It was a spectacular flop. The first day was training. The second day we were supposed to use these new tools in the field during a community-driven settlement profile. The second day came and the only person using the new tool was me — I gave up half way through. We resorted to pen and paper.

When we got back to the US, we didn’t go back to the drawing board. We threw it in the trash. We were supposed to make a tool that could be used in over 30 countries in the Global South in community-driven data collection activities. Different languages. Different technological capacities. Different types of data collection. Different understandings of the word household. We couldn’t even get one community group to understand the prototype.

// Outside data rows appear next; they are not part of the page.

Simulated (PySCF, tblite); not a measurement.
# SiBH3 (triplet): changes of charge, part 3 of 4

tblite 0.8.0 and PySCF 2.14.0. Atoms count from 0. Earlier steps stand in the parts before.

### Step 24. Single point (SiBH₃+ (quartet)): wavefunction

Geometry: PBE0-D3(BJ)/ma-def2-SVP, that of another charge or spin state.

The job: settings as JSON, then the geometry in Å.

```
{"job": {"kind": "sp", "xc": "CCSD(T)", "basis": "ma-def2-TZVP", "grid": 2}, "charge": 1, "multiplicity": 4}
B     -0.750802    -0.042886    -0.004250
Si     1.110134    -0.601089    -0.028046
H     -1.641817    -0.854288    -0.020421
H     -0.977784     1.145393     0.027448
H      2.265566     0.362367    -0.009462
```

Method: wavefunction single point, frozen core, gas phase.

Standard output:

Certain technologies and platforms thrive on being unfriendly to new users. This may sound strange, but do you remember the first time you used Twitter? Snapchat? Have you ever tried to teach someone your own age how to use Twitter or Snapchat? Have you tried to explain to a parent how they work? What about a grandparent?

Twitter makes absolutely no sense until you use it. Snapchat is successful precisely because it confuses olds. These platforms aren’t hard to use once you are in but they make it hard to get in.

Users like these platforms because there is a price to entry. Once you learn how to use them, you become a part of the club. It’s an initiation ritual. Don’t want to spend the time understanding what a follower is and what a retweet means? Sorry, you don’t belong.

In these platforms, there is a high amount of friction for new users. Either you overcome this and are rewarded, or you remain an outsider.

Most companies take the opposite approach. They want everyone in: Facebook, Apple, Slack (current pinnacle of user friendly). These companies try to get as many people using their tools as possible with minimal resistance.

Even though they make it easy, they still force you to think in a certain way. Try riding a bike in a way it wasn’t designed for. Use your doorknob like it belongs to a sliding door. Use an Apple like it was an Android. Eat an android like it was an apple.

Forcing people to think and act in certain ways is the Achilles’ heel of technology (technology in the broadest sense; try using a fiery stick like its a regular stick). Technology cannot be developed without assumptions.

All tools we create have their own structure and terms of use. New users must learn these peculiarities. This can be an asset (Snapchat, Twitter) or something to minimize. You have to face this hurdle or ignore it at your peril (and without compassion for your users).

In the end, we succeeded in creating a new data collection pipeline for Slum/Shack Dwellers International with lots of awesome work from communities worldwide, Ona, and Enketo, and partners at SDI.

Over 7,000 communities worldwide have collected and updated their profile data in a year, a feat that previously took over five years. In Accra, Ghana the community and support partners have data on over 4,000 services: whether the service is working, the quality of the service, and who owns and manages the service (perhaps better data than the city government has):

Informal Settlement Services in Accra (Interface: Ona.io, Data: SDI & People’s Dialogue on Human Settlements, Ghana)

Create a user friendly product by admitting your product isn’t user friendly

  1. Minimize new user friction.
  2. Admit that users need to learn new ideas. Users will be uncomfortable at first, that’s okay.
  3. Introduce new concepts, terms, and UI elements slowly. Let users test one function at a time. Guide them through the process but do not force them to move forward. Make sure users can enter or move forward at their own pace.
  4. Allow users to enter at any level of complexity. Give users small and concrete awards for each new hurdle they cross.

Read the details of how we addressed these with SDI.

Each technology and platform will be different. For another example, look at the writing experience here on Medium.

  1. Minimal friction. “Write here” box on the homepage. Once click and users get a text box, a familiar thing.
  2. Admit users will be uncomfortable. Don’t make them “start a new draft.” That sounds like a commitment. Let them write first, explore functionality later.
  3. Add concepts slowly. Want see more features? Go full screen and show formatting tips on the bottom but don’t force a user through them.
  4. Instant rewards. Write something and publish. It takes two clicks and some writing to publish content. Awesome.

Medium starts with the most basic functionality (writing) and allows the user to expand their knowledge as they get comfortable.

Your product will not be user friendly. Admit it to yourself. Help your users through the friction. Have compassion for them. Introduce ideas slowly.

Each user needs an entry point. Too simple and they will overlook the tool as too basic. Too complex and they will get frustrated and leave. Identify the steps of complexity of your technology and make it straightforward to enter at any point on the ladder.

Finally, make sure they get rewards for their learning & patience.

And if you want to build the next Snapchat? Do the opposite of everything above.